DIRECTOR: Timur Bekmambetov
Who thought it was a good idea to remake Ben-Hur? Well, on paper, it would seem to be a possibility. Ben-Hur has been hitting our cinema screens since 1907, with three other theatrical versions before this one; a short silent effort in 1907, the 1925 silent epic and the blockbusting MGM epic from 1959.
But this follows stage plays, TV movies and even animated movies, all based on General Lee Wallace’s 1880 novel of the same name. But if a comparison is to be made, let us focus on the 1959 Charlton Heston movie. That, which ran for over three and half hours, takes its time to establish characters and situations, then takes us on a journey across the Roman Empire as we follow the turmoil of Judah Ben-Hur, betrayed by his best friend, a Roman who he considered to be a brother.
This journey takes place and parallels the life and ultimate execution of Jesus Christ and with this parallel, Judah is gradually inspired to temper his vengeance against his friend turned enemy and after the famous chariot race and the hollow victory therein, he will witness the crucifixion and through several machinations, find solace in the fledgling Christian movement.
So, how does this version hold up? To the 1959 version; not very well. This two-hour action movie is centred around the chariot race from start to finish, something which happens in the second act of the 1959 version but this is NOT the conclusion, but a catalyst for the finale.
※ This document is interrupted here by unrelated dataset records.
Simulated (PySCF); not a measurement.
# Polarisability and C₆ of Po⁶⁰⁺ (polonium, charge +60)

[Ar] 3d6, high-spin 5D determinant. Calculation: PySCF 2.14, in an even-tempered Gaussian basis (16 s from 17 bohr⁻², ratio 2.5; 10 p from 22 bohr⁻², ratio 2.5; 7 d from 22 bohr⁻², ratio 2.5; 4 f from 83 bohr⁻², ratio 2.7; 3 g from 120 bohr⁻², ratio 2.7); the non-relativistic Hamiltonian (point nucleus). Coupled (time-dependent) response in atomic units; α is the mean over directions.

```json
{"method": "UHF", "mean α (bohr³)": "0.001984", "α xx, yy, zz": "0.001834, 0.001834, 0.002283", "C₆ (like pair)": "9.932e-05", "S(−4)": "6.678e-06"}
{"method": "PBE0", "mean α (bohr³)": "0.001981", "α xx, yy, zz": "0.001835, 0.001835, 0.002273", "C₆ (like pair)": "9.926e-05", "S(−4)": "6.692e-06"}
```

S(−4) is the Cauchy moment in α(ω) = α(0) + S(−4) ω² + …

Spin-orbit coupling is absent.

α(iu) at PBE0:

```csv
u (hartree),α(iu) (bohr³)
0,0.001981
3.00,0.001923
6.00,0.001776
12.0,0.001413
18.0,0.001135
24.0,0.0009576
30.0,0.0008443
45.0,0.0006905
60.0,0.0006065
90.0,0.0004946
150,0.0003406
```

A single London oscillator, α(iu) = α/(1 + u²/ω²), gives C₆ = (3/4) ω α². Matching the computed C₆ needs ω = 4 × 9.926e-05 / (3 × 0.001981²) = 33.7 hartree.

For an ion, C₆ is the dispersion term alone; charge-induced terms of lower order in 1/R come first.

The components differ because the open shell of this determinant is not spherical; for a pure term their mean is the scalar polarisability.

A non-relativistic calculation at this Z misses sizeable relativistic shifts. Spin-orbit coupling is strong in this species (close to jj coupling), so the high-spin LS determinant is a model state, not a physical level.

Here, even though the events play out in a similar fashion, they are rushed and none of the character moments are earned. It is as if the film was pitched soley on the concept of showing an action packed chariot race in the 21st century.
If you want to see a modern interpretation of this race, possibly cinema’s greatest such sequence, then look at Star Wars: Episode I’s Podrace which captures the spirit perfectly. The positioning of this race and its significance to the plot was the same in the 1925 version as well, yet the fifteen minute 1907 short pretty much cherry picked the same plot elements as this 2016 version, which is quite telling really.
There was little interest in the story, just a cynical desire to bring this iconic movie back to the big screen and milk it as they would any franchise. But Ben-Hur is a poisoned chalice, so iconic that it would have to have offered something new without losing the original feel to succeed, as this classic simply did not warrant a remake.
But if you are going to remake it, give it a mega budget, which they did not, an all star cast, again, not the case and bring on board a top director to lead this project.
Instead we have a cast of relative unknowns, with Morgan Freeman being the most notable cast member, the director of such movies as Wanted (2007) and a small budget of just $100,000,000, when a blockbuster these days is usually pushing $200,000,000.
The main selling point for the previous two Ben-Hurs was the scale. These were epics and pushed the technology, filmmaking styles and never shied away from the strong religious overtones. Here it looks like it is given little more than lip service hoping to pander to the religious right.
It failed. Darren Aronofsky’s Noah (2013) made more of an impact and it divided audiences, but at least it was faithful to itself, pushed boundaries and left its mark on cinema.
But by the end, my jaw was literally on the floor as the maimed Massalia reconciled with Judah and the pair ride off into the sunset together, all forgiven….
And more importantly, what was the point? Jesus sacrified himself, (in the story) so that people like Judah would put down their swords and learn to forgive, yet in the end, Judah and Massalia sacrifice nothing as they both regain their friendship and live happily ever after. In the previous versions, Ben-Hur beat Massalia but he has the last laugh as his mother and sister have been left with leprosy, that is until Jesus’ death sparks a miracle which cures them. This was his reward for seeing the error of his ways, not getting his family and his friend back.
In the end, this is not a bad action romp, very watchable and is an entertaining spectacle but ultimately forgettable. It will entertain for two hours but leaves you with nothing to think about, unlike the books, plays and films which have preceded this.